European Space Agency's Goce satellite falls to Earth
- Published
The European Space Agency's (Esa) Goce satellite has re-entered the Earth's atmosphere, burning up in the process.
US tracking data suggests any surviving debris fell into the South Atlantic, just off the tip of South America, south of the Falkland Islands.
Dubbed the "Ferrari of space" because of its sleek looks, Goce is the first Esa mission to make an uncontrolled re-entry in more than 25 years.
The gravity mapping probe's plunge was inevitable once it ran out of fuel.
The mission was operating in an extremely low orbit - at 224km altitude, the lowest of any scientific satellite - and needed to constantly thrust an electric engine to stay aloft, but last month its reserves of xenon fuel were exhausted.
Pre-return modelling had indicated that perhaps a fifth to a quarter of Goce's one-tonne mass could have endured the fiery fall through the atmosphere.
Its sophisticated gradiometer - the instrument used to make gravity measurements - incorporated composite materials which were expected to ride out the destructive forces that would ordinarily incinerate traditional components.
Tracking project
The Inter-Agency Space Debris Coordination Committee - the global forum on "space junk" - chose Goce as its special study project for 2013. This meant a large number of tracking and surveillance facilities around the world were activated to monitor the satellite's descent to Earth.
A signal from Goce was last acquired at 22:42 GMT on Sunday as it passed 121km (75 miles) above Antarctica. Data from the United States Strategic Command (USSTRATCOM) indicated that re-entry occurred a little over one orbit of the Earth later, with the spacecraft starting to break up at 00:16 GMT on Monday at an altitude of about 80km.

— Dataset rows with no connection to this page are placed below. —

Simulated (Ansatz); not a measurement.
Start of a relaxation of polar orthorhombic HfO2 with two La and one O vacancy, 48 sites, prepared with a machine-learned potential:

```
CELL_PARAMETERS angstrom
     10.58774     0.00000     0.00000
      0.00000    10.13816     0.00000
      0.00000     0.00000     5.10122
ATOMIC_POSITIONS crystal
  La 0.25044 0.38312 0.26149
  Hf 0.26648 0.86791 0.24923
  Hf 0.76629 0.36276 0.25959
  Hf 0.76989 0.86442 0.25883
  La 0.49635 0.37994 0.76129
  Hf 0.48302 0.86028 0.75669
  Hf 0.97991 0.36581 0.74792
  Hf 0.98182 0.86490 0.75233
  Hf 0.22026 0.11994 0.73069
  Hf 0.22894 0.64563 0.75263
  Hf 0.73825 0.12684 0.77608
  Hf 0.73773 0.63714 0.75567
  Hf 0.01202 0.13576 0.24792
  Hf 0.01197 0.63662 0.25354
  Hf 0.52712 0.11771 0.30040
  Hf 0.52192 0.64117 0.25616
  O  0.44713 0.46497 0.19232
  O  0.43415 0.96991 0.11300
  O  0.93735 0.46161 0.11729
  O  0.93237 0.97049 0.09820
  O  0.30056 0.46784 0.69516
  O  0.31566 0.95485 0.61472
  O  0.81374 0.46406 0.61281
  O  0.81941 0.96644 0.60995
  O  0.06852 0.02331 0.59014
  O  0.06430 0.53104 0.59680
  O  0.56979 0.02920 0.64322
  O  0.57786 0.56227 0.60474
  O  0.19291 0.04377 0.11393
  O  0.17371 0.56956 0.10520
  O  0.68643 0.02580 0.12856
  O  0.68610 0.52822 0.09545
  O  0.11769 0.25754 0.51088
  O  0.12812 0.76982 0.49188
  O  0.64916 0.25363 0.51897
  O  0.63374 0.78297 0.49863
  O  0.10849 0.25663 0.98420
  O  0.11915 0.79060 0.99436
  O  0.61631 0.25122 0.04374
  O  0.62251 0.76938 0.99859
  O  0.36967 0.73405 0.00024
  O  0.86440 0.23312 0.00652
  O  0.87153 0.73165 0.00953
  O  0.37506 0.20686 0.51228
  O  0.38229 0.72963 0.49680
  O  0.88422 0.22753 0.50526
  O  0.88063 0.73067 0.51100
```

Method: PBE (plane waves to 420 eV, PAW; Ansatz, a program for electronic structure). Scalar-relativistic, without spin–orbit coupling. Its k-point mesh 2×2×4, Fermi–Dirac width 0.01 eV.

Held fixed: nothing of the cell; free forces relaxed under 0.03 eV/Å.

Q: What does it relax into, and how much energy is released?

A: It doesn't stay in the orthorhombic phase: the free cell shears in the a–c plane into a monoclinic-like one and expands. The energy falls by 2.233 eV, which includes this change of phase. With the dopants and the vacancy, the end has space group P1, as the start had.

This would have put any debris fall in the South Atlantic just east of Tierra Del Fuego.
"Goce survived for a few minutes longer than we expected - but since re-entries are difficult to predict, this is not very surprising," Holger Krag from Esa's Space Debris Office told BBC News.
Goce's slender, fin-shaped construction, combined with its magnetic attitude-control system, maintained a stable orientation until very late in the descent. Engineers monitoring the last hours of the satellite from Europe's Space Operations Centre in Darmstadt, Germany, observed Goce to keep a straight-on approach as it dipped deeper and deeper into the atmosphere.
"This was due to the shape of Goce, which was designed in such a way that it was aerodynamically stabilised," said Dr Krag.
Statistics show that there is typically at least one piece of tracked space "junk" re-entering the Earth's atmosphere every day; with, on average, one intact defunct spacecraft or old rocket body coming back every week.
Esa's last mission to make an uncontrolled re-entry was the magnetosphere explorer Isee-2, which came back in 1987.
The agency does, however, regularly manage controlled re-entries. Its space station freighter, the Automated Transfer Vehicle, can weigh some 13 tonnes when it comes back to Earth.
It has fuel and thrusters to direct its destructive dive towards the vast and uninhabited waters of the Southern Ocean, east of New Zealand.
Goce (Gravity Field and Steady-State Ocean Circulation Explorer) was launched in 2009 as part of a series of innovative environmental research satellites.
Its super-sensitive gradiometer was used to detect the tiny variations in the pull of gravity across the surface of the Earth.
Its maps have very broad applications. The data is a key reference in civil engineering for relating heights measured at widely separated locations, and for the computer models that need to understand how the oceans move to forecast future changes in climate.